It was my intention to count down the last five days of work, a 5, 4, 3, 2, 1 celebration of all the good things that came along with teaching. But who had time to write? I've been busy teaching, creating finals, grading essays and make-up work, to say nothing of cleaning out my classroom. (Where do I put all this memorabilia? I want to keep forever the notes, cards, drawings and goofy things for my desk kids have made for me over the years. I still have the tiny clay giraffe Diego Salas made for me a dozen years ago.)
So the days have gotten away from me. But then this happened today, which really spurred me on to document some of the wonderfulness:

As part of our regular celebration of poets and poetry, my Honors classes and I watched Dead Poets Society whenever we had a spare twenty minutes here and there. It took the entire year to finish it, but we did.

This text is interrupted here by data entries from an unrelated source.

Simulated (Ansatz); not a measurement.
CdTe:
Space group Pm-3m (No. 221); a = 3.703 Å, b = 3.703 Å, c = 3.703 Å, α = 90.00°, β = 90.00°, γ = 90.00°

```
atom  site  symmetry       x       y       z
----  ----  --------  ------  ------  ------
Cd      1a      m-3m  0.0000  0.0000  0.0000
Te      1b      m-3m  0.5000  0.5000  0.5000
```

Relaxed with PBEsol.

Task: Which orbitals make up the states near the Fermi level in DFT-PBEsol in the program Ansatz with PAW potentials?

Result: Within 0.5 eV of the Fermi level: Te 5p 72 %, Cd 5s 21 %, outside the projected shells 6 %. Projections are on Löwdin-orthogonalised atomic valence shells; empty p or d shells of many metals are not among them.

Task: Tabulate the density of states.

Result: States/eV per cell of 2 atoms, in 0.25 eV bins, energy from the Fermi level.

So today, at the end of Period One, when I collected all their finals and told them they had completed all work for the class (except for those who will still turn in re-writes tomorrow or the next day), there elapsed a second or two of silence. Then Steve got out of his seat, stood upon his desk and said, "O captain, my captain." Another second clicked off, then other students slowly got out of their desks and stood upon them, saying the same thing. By the third "O captain, my captain," I was nearly overwhelmed with emotion.
Pretty sure they have no idea how much I love them. They are amazing and wonderful.
And on Saturday, we had the Journalism banquet. Every year, after we've distributed the final newspaper for the school year, we all gather at a restaurant and share a meal and laugh over the highlights (and lowlights) of the past ten months. We had a particularly wonderful staff this year, with some funny, quirky new kids and of course, the seasoned veterans who make the paper great. Often, I feel like I'm herding cats or standing in a circus ring with a whip and a chair, trying to get the wild beasts to get their stories done. I scolded them a lot this year.
And what did they do in return? They gave me gifts.
They gave me two beautiful bouquets of flowers and a box of chocolates and a Starbucks gift card and an adorable stuffed giraffe—and a picture of me with the entire class that they had just taken two days before. It was mounted in a frame and around the matting they had all written personal notes. The only reason I didn't break down crying was that they'd had me laughing all evening. These, too, are amazing and wonderful kids.
One of the chores I had to do today was to return 36 copies of the freshman literature textbook to the library. They've been in my classroom for a decade. Two of my freshman favorites, Rosa and Denny, just happened to stop by my room after school. When I asked Rosa to help, she and Denny took over the job, pushing a cart over from the library, loading it up, then navigating the unwieldy vessel all the way back to the library.
More amazing and wonderful kids.

What will tomorrow bring?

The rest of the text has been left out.